Something shifted when I understood: it is safe now. It is safe to be chosen. There is nothing I need to do or be to attract money. I make money because I am. Because I exist. I let it all out until I hit a point where all the emotional charge just went away – money felt like air — neutral, always available, not a thing — it would always stay.
A few days later, I thought casually — just as a passing thought — that I should get a head start on my taxes since it’s easier to get promo codes early. I was so detached, so unbothered by the how, that I didn’t even clock it as significant or an inspired action. I just started gathering documents and sent them to my CPA.
Three days later, my tax return was ready. I had been expecting to owe $3,000–$8,000 as I had in previous years.
Instead, I was owed a refund of $35,000.
My jaw dropped. I had blown past my intention within five days, seven times over. And the entire time — I had not once felt the nagging pull of money worry. Not even a flicker. If anything sticky came up, I tapped it out immediately. I wasn’t in some euphoric high-vibe state. I was stressed about work, wrangling my kids, doing laundry. I simply wasn’t making money a thing. It was energetically neutral — and that neutrality is what made space for it to land.
Before You Reframe It, You Have to Empty It
Here’s the part no one wants to hear — and the part I was missing for years:
The emotional reaction you have to money isn’t just a thought pattern. It is energy stored in your body. And until you neutralize it, no amount of reframing will hold. If the belief is still emotionally alive inside you — if it still carries anger, grief, fear, shame, or resentment — affirmations will feel fake. Reframes will feel hollow. You’ll need to repeat them thousands of times and still feel that quiet, nagging question: but how? Because your nervous system is still in protection mode. Before I could shift anything around money, I had to let myself feel everything I had suppressed about it.

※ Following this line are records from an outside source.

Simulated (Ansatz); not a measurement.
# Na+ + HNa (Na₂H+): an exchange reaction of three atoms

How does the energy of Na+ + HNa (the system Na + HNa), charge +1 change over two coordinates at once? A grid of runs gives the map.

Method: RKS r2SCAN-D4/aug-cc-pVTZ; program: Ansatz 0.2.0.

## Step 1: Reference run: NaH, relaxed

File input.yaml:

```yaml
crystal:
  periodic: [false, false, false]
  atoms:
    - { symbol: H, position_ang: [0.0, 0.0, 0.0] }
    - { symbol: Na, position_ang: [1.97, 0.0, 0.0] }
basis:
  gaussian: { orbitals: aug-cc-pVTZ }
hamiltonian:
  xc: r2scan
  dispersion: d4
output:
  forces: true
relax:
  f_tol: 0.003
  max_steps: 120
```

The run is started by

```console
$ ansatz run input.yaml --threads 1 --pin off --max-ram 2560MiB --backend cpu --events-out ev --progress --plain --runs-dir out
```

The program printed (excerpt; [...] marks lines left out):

The unfairness. The jealousy. The exhaustion. The anger at working so hard. The grief of feeling overlooked. The fear of instability.
I didn’t process it intellectually. I let myself feel it until it burned out. I said it out loud — the ugliest, most unreasonable, most embarrassing versions of it. It felt like throwing up poison that had been stored in my body for years. And there’s a moment in deep emotional release — if you’ve experienced it, you know — where you cry so hard there are no more tears left. Or the anger peaks so intensely you scream, and then it dissolves. And what’s left afterward is not chaos. It’s quiet. It’s peace. It’s that exhale of: ah. It’s gone.
That’s when the shift happens. Not when you convince yourself of abundance. Not when you repeat affirmations. But when the emotional charge leaves your body. Emotion is energy in motion. If it’s not allowed to move, it stays stored. And stored emotion becomes subconscious identity. And subconscious identity becomes your financial ceiling.
When I fully felt the grief around ‘money never chose me,’ something emptied. It stopped being a wound and became just information.
That’s the difference.
You cannot build wealth consciousness on top of suppressed scarcity emotion. It will collapse under pressure every time. But when you fully empty the emotional container — when you let yourself feel the worst of it without trying to fix it — something extraordinary happens. The belief loses its charge. It becomes neutral. And neutrality is where wealth can finally land. Because neutrality means safety.
So before you ask, ‘What should I believe instead?’ Ask first: ‘Have I allowed myself to fully feel what’s already here?’
Don’t bypass it. Don’t spiritually override it. Let it move. And when it leaves — clarity will arise on its own. You won’t need to force a new belief. It will just be there.
Have you ever allowed yourself to fully feel into your money beliefs — even all the ugliness, all the shame, all the things you think make you a bad person for feeling? I’d love to know where you are in this journey.